I am extremely ashamed to admit that *I think* The Wanted by Robert Crais is the first book I’ve read in his Elvis Cole series.
I was going to say I have no idea why, but if I’m completely honest I guess I’ve perhaps conjured up some image of a wannabe Elvis Presley in my mind and have thought he’d be kinda naff (apologies to fans of Elvis or Elvis look-alikes but I Just. Don’t. Get. It: the allure of Elvis so many years later, or the whole Vegas culture), but our private detective wasn’t at all like that.
Elvis Cole was younger than I expected and I actually really really liked him!
by Robert Crais
Series: Elvis Cole #17, Joe Pike #6
Published by Simon & Schuster UK
on January 1st 2018
Source: Simon & Schuster
Genres: Thriller / Suspense
ISBN: 1471157482, 9781471157486, 9781471157509
Seventeen-year-old Tyson is a normal teenaged boy – he’s socially awkward, obsessed with video games, and always hungry. But his mother is worried that her sweet, nerdy son has started to change… and she’s just found a $40,000 Rolex watch under his bed. Suddenly very frightened that Tyson has gotten involved in something illegal, his mother gets in touch with a private investigator named Elvis Cole and asks him to do some digging.
Cole uncovers a connection between Tyson and eighteen unsolved burglaries in LA’s ritziest neighbourhood. Tyson spooks and runs.
And then the bodies start turning up…
Elvis very much reminded me of Spenser – the smart talking old school gumshoe / PI in the Robert B Parker series of the same name. (Umm…. Spenser, in case you were confused!)
It was kinda strange but also a huge relief that Crais doesn’t spend a huge amount of time on backstories. There’s reference to Elvis’s current romantic relationship (though he attracts some attention in this outing as well) but we don’t actually spend a lot of time in his personal life. Many of the series I read are very much character-driven, but – on this occasion anyway – it wasn’t the case.
Indeed, this book is centred around its very engaging plot. And Crais offers up one that’s complex and comes complete with a myriad of bad guys and threads for us to follow. It’s not really a ‘whodunnit’; it’s more about Elvis’s investigation than hinging on a great ‘reveal’ at the end. It sounds wanky but this is very much about the journey rather than the destination. #sorrynotsorry
That’s not to say there’s no closure, because there is. And we get enough insight into the players involved – Elvis, his client Devon, her son Tyson, and her son’s friends – to care about their fate.

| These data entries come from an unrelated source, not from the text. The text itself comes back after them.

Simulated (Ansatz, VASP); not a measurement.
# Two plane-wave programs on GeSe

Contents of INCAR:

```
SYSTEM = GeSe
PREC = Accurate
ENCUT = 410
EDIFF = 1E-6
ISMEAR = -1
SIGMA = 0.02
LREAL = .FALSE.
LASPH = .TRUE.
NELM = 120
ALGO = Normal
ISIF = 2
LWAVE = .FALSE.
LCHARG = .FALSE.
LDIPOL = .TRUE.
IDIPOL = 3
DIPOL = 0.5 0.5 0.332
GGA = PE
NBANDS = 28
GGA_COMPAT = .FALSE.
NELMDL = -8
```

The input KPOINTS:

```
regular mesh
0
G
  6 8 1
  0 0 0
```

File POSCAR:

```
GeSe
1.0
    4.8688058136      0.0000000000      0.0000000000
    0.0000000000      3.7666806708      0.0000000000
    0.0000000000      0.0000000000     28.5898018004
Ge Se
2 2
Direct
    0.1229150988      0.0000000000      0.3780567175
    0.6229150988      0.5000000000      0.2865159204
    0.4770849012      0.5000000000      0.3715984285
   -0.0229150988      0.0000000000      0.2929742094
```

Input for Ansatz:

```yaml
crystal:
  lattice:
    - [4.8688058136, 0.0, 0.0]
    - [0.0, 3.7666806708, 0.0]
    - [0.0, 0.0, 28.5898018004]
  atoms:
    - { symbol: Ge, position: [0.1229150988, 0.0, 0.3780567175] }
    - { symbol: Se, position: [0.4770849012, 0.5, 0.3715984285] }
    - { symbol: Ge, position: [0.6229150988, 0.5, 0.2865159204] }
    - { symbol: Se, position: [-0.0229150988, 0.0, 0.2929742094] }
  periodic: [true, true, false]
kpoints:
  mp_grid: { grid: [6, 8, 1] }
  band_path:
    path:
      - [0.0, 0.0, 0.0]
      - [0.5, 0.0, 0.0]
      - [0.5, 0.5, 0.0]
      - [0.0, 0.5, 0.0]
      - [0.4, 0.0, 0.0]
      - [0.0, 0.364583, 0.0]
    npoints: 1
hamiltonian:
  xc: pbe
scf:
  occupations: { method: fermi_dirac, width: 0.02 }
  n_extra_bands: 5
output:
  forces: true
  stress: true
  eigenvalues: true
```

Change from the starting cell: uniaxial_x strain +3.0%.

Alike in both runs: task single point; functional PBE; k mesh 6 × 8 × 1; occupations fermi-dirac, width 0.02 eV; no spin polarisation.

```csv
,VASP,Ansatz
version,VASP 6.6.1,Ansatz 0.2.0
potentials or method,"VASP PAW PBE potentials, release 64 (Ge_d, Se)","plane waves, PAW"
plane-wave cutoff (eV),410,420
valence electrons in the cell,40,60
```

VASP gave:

The book’s also well-paced and I was loath to put it aside as we got closer to a conclusion. There is the age-old ‘race against time’ to save the goodies, but it’s certainly not clichéd or predictable.
If / when I have time I’d love to go back and read this series (in order) in its entitreity because it’s a while since I’ve come to something part-way through, that makes me want to learn more about our series’ main characters and confident in the quality and consistency of the various mysteries and whodunnits that help us get there. So often authors reveal previous cases – rendering reading them redundant, or make readers feel as if they’ve arrived late to a party and missed the introductions. (Also Elvis’s partner Joe Pike sounds really intriguing and I’m certainly keen for more info on this elusive marine / special forces type!)
The Wanted by Robert Crais will be published in Australia by Simon & Schuster and available in early January 2018.
I received a copy of this book from the publisher for review purposes.